United States District Court, S.D. Alabama, Southern Division

July 17, 2019




         This action is before the Court on Defendant Christopher Lee Singleton's “request that the Court issue an order to time served, because the sentence imposed was to be served concurrently with the State” (doc. 165). Upon consideration and for the reasons set forth herein, the motion is DENIED, or in the alternative, DISMISSED for lack of jurisdiction.

         On March 10, 2016, Singleton was arrested by Alabama law enforcement officers in Dallas County, Alabama for the conduct underlying his federal offense. He was brought into federal custody on March 22, 2016, upon execution of a writ of habeas corpus ad prosequendum and arrest warrant. Singleton and four co-defendants were indicted in a seven-count indictment for marijuana trafficking offenses and possession of a firearm by a prohibited person (doc. 14). Singleton pleaded guilty to Count 1, conspiracy to distribute marijuana. On November 10, 2016, he was sentenced to a term of 33 months[1] (doc. 148). The remaining counts against him, including possession of a firearm, were dismissed (Id.).

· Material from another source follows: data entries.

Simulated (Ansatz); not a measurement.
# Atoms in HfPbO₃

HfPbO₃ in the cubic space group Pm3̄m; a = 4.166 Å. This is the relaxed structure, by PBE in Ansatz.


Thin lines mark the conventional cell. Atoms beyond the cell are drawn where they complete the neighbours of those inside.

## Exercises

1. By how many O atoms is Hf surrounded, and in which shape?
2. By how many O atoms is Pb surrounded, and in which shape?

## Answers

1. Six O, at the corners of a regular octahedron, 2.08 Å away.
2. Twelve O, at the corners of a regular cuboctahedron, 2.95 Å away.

         Singleton returned to state custody and was sentenced February 3, 2017, to a term of 180 months “to be served concurrently with the federal sentence” (doc. 165, p. 4 (State of Alabama Felony Sentencing Order)). The sentence was a “split sentence” whereby he would serve 36 months with the Alabama Department of Corrections beginning “immediately” and that “[f]ollowing incarceration, the unserved portion of the sentence shall be suspended . . .” (Id., p. 5).[2] Two years later, on February 12, 2019, Singleton was placed in the custody of the Federal Bureau of Prisons (BOP) to begin serving his federal sentence. His estimated release date is July 5, 2021.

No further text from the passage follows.